Demonstrators have demanded Kazakh authorities do more to protect ethnic Kazakhs who have been caught up in the Chinese sweep. Kazakhstan’s government, however, has been wary of angering Beijing, which is a major investor in Kazakhstan and throughout Central Asia.

As many as 2 million Uyghurs, Kazakhs, and members of Xinjiang's other indigenous, mostly Turkic-speaking Muslim ethnic groups have been taken to detention centers in the western Chinese region, according to the U.S. State Department.

China denies that the facilities are internment camps, but people who have fled the province say that thousands are undergoing "political indoctrination" at a network of facilities known officially as reeducation camps.

After Kazakhstan gained independence following the Soviet collapse in 1991, many ethnic Kazakhs from Xinjiang and elsewhere resettled in Kazakhstan, as part of a state program.

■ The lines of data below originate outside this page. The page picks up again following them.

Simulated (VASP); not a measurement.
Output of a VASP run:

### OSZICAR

Many obtained permanent residence or citizenship but continue to visit Xinjiang either to see relatives or for bureaucratic reasons. Some have reportedly facing pressure from Chinese authorities or even arrest and imprisonment.

Kazakhs are the second-largest Turkic-speaking indigenous community in Xinjiang after Uyghurs. The region is also home to ethnic Kyrgyz, Tajiks, and Hui, also known as Dungans.

China's largest ethnicity, the Han, is the second-largest ethnic group in Xinjiang.